Understanding Deferred Fixed Annuities

When it comes to low-risk investing, annuities have traditionally been considered a good option.Generally associated with a steady stream of income, they can provide security for those looking to grow their savings and protect against market volatility. But it’s important to understand that annuity purchasers have options at the end of their term. A common type of annuity is a deferred fixed annuity which offers the flexibility of a lump sum payment at the end of the investment period rather than making payment throughout the life of the annuity, or the owner’s lifetime.

Understanding Deferred Fixed Annuities

While deferred fixed annuities don’t immediately pay a consistent stream of income, they do offer some important benefits. Among these are a fixed annual percentage yield (APY) rate and tax-deferred growth, which can help to grow savings over time without being subject to interest rate changes or market fluctuations.  

Serving as a great alternative to savings vehicles such as high-yield savings accounts or certificates of deposit (CDs), deferred annuities also typically have higher rates of return in exchange for less liquidity. They also generally have more flexibility than CDs by allowing investors to withdraw up to 10% of their funds each year after the first contract year. 
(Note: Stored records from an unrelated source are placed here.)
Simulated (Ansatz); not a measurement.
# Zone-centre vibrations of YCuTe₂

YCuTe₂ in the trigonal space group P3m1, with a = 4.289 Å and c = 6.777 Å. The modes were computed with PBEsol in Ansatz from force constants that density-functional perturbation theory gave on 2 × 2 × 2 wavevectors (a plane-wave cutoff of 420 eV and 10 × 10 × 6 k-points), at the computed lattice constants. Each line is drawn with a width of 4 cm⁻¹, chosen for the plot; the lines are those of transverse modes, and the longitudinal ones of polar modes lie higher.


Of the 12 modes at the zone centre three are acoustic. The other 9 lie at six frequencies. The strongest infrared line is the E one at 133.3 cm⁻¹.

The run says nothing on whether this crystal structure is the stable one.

For investors who do want to opt for a steady income stream, deferred annuities can also provide payout options upon annuitization as an alternative to lump sum payments. If investors choose to go this route, deferred annuities typically offer regular fixed payments over the course of five to 10 years, or life, which can serve as a guaranteed form of income.

What to Consider

Determining whether a deferred fixed annuity is right for you comes down to your personal goals and investment horizon. For investors who need a consistent stream of income now, an immediate annuity may be a better option. With this type of product, investors are guaranteed regular fixed payments throughout the lifetime of the annuity, though it’s worth noting that immediate annuities don’t benefit from tax deferred growth the same way that deferred annuities do. For those with longer investment horizons of three to 10 years, a deferred fixed annuity could provide a higher rate of return and act as a great alternative to high-yield savings accounts or CDs. In addition to protecting your savings, a deferred annuity can also provide peace of mind by removing the risk associated with market volatility. For investors seeking financial security, this can help to create balance within their portfolios.

The Bottom Line

Different types of annuities serve different needs, so deciding which type is best for you comes down to understanding your short- and long-term goals as well as your overall financial priorities. While investing always carries some level of risk, lower-risk options such as deferred annuities can help to provide a safety net irrespective of market behavior. If you’re looking for longer-term investment that can help you grow your money safely and act as a counterbalance to market swings, fixed deferred annuities could be a good option for you.